Skip to main content
Version: v1.1

Service Manager

Introduction

The Service Manager (SM) is the AosCore component responsible for the complete lifecycle of service instances on a Node. It handles everything from acquiring and storing OCI service images, through launching containers or native processes, to monitoring resource usage and collecting logs.

Every Node in a Unit runs its own SM instance. The SM connects to the Communication Manager (CM) on the Main Node via gRPC, receives deployment commands, and reports back instance status, monitoring data, alerts, and logs.

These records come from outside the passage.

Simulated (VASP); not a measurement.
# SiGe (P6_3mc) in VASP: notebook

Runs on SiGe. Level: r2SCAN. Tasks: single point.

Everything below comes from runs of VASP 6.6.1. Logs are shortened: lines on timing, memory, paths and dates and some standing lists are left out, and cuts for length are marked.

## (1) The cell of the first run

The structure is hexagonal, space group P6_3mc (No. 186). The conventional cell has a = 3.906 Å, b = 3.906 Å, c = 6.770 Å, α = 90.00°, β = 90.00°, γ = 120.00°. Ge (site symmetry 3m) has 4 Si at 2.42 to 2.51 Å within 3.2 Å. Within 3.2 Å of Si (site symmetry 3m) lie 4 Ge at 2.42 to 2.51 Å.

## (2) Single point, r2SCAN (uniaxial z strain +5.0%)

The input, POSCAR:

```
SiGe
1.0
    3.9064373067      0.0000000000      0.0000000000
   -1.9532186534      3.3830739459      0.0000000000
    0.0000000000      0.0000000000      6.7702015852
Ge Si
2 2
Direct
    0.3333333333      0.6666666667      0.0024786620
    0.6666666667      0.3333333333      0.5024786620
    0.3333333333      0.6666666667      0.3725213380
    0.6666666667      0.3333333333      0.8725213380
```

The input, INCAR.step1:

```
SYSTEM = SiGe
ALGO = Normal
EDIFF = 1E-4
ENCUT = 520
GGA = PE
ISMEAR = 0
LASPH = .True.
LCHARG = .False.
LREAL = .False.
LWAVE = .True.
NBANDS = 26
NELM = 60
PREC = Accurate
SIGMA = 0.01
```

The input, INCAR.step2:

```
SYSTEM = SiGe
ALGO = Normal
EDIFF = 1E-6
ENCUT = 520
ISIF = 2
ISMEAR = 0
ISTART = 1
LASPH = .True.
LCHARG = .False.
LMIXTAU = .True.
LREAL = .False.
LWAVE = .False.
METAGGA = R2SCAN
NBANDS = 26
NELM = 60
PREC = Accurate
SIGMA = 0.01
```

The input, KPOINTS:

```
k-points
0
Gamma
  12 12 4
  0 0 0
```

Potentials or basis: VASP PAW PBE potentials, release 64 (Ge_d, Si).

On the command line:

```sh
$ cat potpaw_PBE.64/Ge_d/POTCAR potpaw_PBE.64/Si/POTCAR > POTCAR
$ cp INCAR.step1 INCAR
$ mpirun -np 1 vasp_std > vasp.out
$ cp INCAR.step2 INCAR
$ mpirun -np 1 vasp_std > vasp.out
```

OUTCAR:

Process: aos_servicemanager

Role Within the Architecture

The SM operates as a managed executor — it does not make autonomous decisions about which services to run. Instead, it receives instructions from CM (via the smcontroller interface) and carries them out:

  1. Receives instance update commands from CM specifying which services to start or stop
  2. Acquires required service images (downloading and verifying OCI layers)
  3. Launches service instances using the appropriate runtime (container or native)
  4. Enforces resource limits (CPU, RAM, storage, network bandwidth)
  5. Monitors Node and instance resource consumption
  6. Reports status, metrics, alerts, and logs back to CM

This separation of concerns means the SM has no direct cloud connectivity — all communication with AosCloud flows through CM.

Subcomponents

The SM is composed of the following internal modules:

ModuleResponsibility
imagemanagerManages OCI service images — coordinates image download, layer unpacking, storage, and integrity verification
launcherStarts and stops service instances — supports multiple runtime types (container, boot, rootfs) through a pluggable runtime interface
resourcemanagerProvides resource information — tracks available host resources (devices, shared resources) for service allocation
networkmanagerConfigures per-service networking — CNI plugin execution for network setup/teardown, traffic monitoring via iptables
monitoringCollects Node-level resource metrics — CPU, RAM, disk usage, and network traffic for the Node and individual service instances
alertsGenerates alert events from systemd journal — watches journal entries for configured patterns and threshold violations
logproviderCollects and forwards logs on demand — system logs, per-instance logs, and crash logs
smclientgRPC client connecting to CM — registers the SM, receives commands, sends status and telemetry upstream
iamclientClient interface to IAM — obtains TLS certificates, Node identity, and service permissions
databaseLocal SQLite storage with schema migration — persists service image metadata, instance state, network configuration, and traffic data

Key Interfaces

CM Interface (outbound gRPC client)

The SM connects to CM's smcontroller as a gRPC client using the servicemanager/v5 protocol. On connection, the SM:

  1. Registers itself by sending SMInfo — reporting its Node ID, available runtimes (with capabilities like DMIPS, RAM, OS/architecture info), and host resources
  2. Receives commands from CM:
    • UpdateInstances — start or stop specific service instances
    • UpdateNetworks — configure network parameters for services
    • GetNodeConfigStatus / CheckNodeConfig / SetNodeConfig — Node configuration management
    • SystemLogRequest / InstanceLogRequest / InstanceCrashLogRequest — log retrieval
    • GetAverageMonitoring — request averaged monitoring data
    • ConnectionStatus — cloud connection state notifications
  3. Reports back to CM:
    • UpdateInstancesStatus / NodeInstancesStatus — instance lifecycle state changes
    • InstantMonitoring / AverageMonitoring — resource usage metrics
    • Alert — threshold violations and system events
    • LogData — requested log content

The connection is secured with mutual TLS using certificates obtained from the local IAM instance.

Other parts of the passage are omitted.